A LAY INITIATIVE FORMED TO DEFEND

CATHOLIC TEACHING ON THE FAMILY

Sermon on the third Sunday after Easter

By a Dominican friar

“I beseech you, as strangers and pilgrims, to refrain yourselves from carnal desires which war against the soul, having your conversation good among the gentiles.”

One of the things which every believer must experience today, at least in this country, is the difficulty of having different “first principles” from the world around him. A single lifetime ago, this was far less true. Take the question of cohabitation outside marriage, for example: just one lifetime ago, in England, this was considered a shocking thing, not just by Catholics, but by majority of people. Today, that sense of shock has entirely vanished from the population as a whole; and yet we must hold that cohabitation outside marriage is still a mortal sin — just as much today as it was in 1950. 

That is just one example of what I mean by a disagreement in first principles between ourselves and other people, and it would be easy to add others.

This increasing separation of the attitudes of Catholics from those of others, as well as often being awkward or painful in itself, can also be dangerous. It can lead us to feel that non-Catholics are impossible to influence, as though a great gulf had been fixed between us and them, which no one could cross. We seem to find this same attitude in the Jews, in the time of Our Lord, in relation to the gentiles among whom they lived. Remember how, when St Peter went to preach at the house of the centurion Cornelius, the Holy Ghost came upon Cornelius and the other gentiles so that they began to speak in foreign languages and to praise God. St Luke says that Peter’s fellow Jews were astonished “that the grace of the Holy Ghost was poured out upon the Gentiles too” (Acts 10:45). The Jews had been so used to thinking of the Gentiles as being separate from God’s people — idolaters and sinners, hardly rational beings at all — that it had never occurred to them that the Gentiles might be raised up to share the same divine adoption which they themselves enjoyed. They had written them off.

St Peter, probably having shared this sentiment when he himself was a Jew, is keen that it should not subsequently become a part of the attitude of Catholics toward those outside the Church. Writing to the faithful, living in various parts of the Roman empire, he says: “Have your conversation good among the gentiles: that whereas they speak evil against you, as evil doers, they may by the good works which they behold in you, glorify God in the day of visitation.” Conversation, of course, has here its very old-fashioned meaning of “way of living”.  But it includes the modern sense of “way of speaking”. So, among other things, St Peter is saying: “do not join with your non-Catholic acquaintances or work-colleagues in speaking ill of others behind their back, or in saying indecent things, or in returning insults for insults”. He tells them not to use their liberty “as a cloak of malice”. I think what he has in mind is Catholics who say to themselves: “these other people are so bad already, that it does not really matter if I do not set them a good example; I may as well fit in with them”. 

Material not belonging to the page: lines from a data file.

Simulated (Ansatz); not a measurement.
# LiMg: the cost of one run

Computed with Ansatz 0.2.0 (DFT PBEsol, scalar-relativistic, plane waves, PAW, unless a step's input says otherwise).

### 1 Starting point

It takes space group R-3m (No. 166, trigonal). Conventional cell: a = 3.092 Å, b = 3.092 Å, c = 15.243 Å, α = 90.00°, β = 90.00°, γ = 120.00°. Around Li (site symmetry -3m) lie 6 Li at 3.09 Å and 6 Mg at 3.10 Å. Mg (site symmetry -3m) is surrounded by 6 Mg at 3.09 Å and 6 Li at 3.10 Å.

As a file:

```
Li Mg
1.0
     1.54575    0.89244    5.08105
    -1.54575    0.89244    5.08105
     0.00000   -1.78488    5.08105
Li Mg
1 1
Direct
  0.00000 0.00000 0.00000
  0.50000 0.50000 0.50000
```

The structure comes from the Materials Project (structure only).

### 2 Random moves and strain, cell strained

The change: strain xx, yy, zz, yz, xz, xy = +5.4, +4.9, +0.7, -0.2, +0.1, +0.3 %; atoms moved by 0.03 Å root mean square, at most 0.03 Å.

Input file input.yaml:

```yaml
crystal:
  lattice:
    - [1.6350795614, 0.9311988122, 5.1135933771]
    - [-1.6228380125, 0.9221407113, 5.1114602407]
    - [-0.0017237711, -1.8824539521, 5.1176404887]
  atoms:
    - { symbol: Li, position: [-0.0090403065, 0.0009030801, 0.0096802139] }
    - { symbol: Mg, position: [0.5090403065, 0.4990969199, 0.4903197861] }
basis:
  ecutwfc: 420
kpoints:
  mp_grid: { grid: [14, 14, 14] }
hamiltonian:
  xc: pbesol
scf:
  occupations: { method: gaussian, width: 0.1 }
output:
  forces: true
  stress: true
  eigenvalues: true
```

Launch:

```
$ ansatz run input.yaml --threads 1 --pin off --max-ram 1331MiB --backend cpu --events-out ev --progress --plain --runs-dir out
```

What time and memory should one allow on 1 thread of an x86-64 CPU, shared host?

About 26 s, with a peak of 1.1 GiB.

This is a mistake: we are constantly influencing other people, without knowing it, for good or bad. No one is so bad that they cannot be scandalised and become worse; no one is so bad that they cannot see a good example and become better. Not that we should usually, consciously, set out to influence our acquaintances or colleagues for their own good by our way of acting or speaking; that would probably only end by making us ridiculous, or objectionable. No, but we should have in mind that we will influence many of them, one way or another, whether we try to or not; and, says St Peter, if we influence them well then, by the good works which they behold in us — even if it is just the good work of not joining in the mockery of some unpopular person — they may glorify God in the day of visitation.

What does he mean by “the day of visitation”? I do not think he means the day of judgement, whether the private judgement or the general one. After all, if someone has not converted during his life-time, it is too late once he is judged. The day of visitation is the day when a person is visited by God’s grace. It is the same sense that Our Lord gives to the word when He laments over Jerusalem, and foretells what is going to happen to the city because it has not known the time of its visitation (Lk 19:44), that is, the time when He came to save it.  

You see, this heathen with whom I share an office, or with whom I work in a supermarket or on a building-site, is someone for whom Christ died. And, having died for this person, Our Lord is not then going to ignore him. No, Christ is going to offer this person graces, and if the person responds to those graces well, he will be led, little by little, towards conversion.  

Now, it may be that the person in question has already been offered graces, and has rejected them so determinedly, that he will no longer be offered any more. That is a possibility, since God does not go on forever offering people the chance to repent, for otherwise sinners would never die. But we can never know in a particular case whether that possibility has been realised, and so we should never assume that it has been. At any moment, God may use my kind act or honest word to set in motion a process which will end in the conversion of this other person.

Only if that does happen will he or she also become what St Peter calls a “stranger and pilgrim” in the world. For that is really what separates us from those around us: not firstly a disagreement about this or that moral principle, but rather a difference in what we consider our home to be; a difference in where we place our hopes. Other people, even if they have a theoretical belief in the afterlife, are seeking to build their happiness in this life: that’s what they focus on. We are looking for what St Paul calls the “city that has foundations”: the home that awaits us in Heaven. That is why Our Lord tells us that there will always be a basic incompatibility between His followers and other people. A Greek philosopher once said that what is characteristic of friendship is that each friend finds the same things pleasant and painful as the other one does. Jesus, on the other hand, says to the apostles: “You shall lament and weep, but the world shall rejoice.” So, we must never write off those around us, though we shall never be at home in this world. Something will be pressing on us — sometimes more lightly, sometimes more heavily — resembling what the expectant mother suffers as she prepares to give birth; or, we should say perhaps, something resembling what the child itself experiences. For we are still in the womb of our Mother the Church; not made for this world, but made to be born into the light.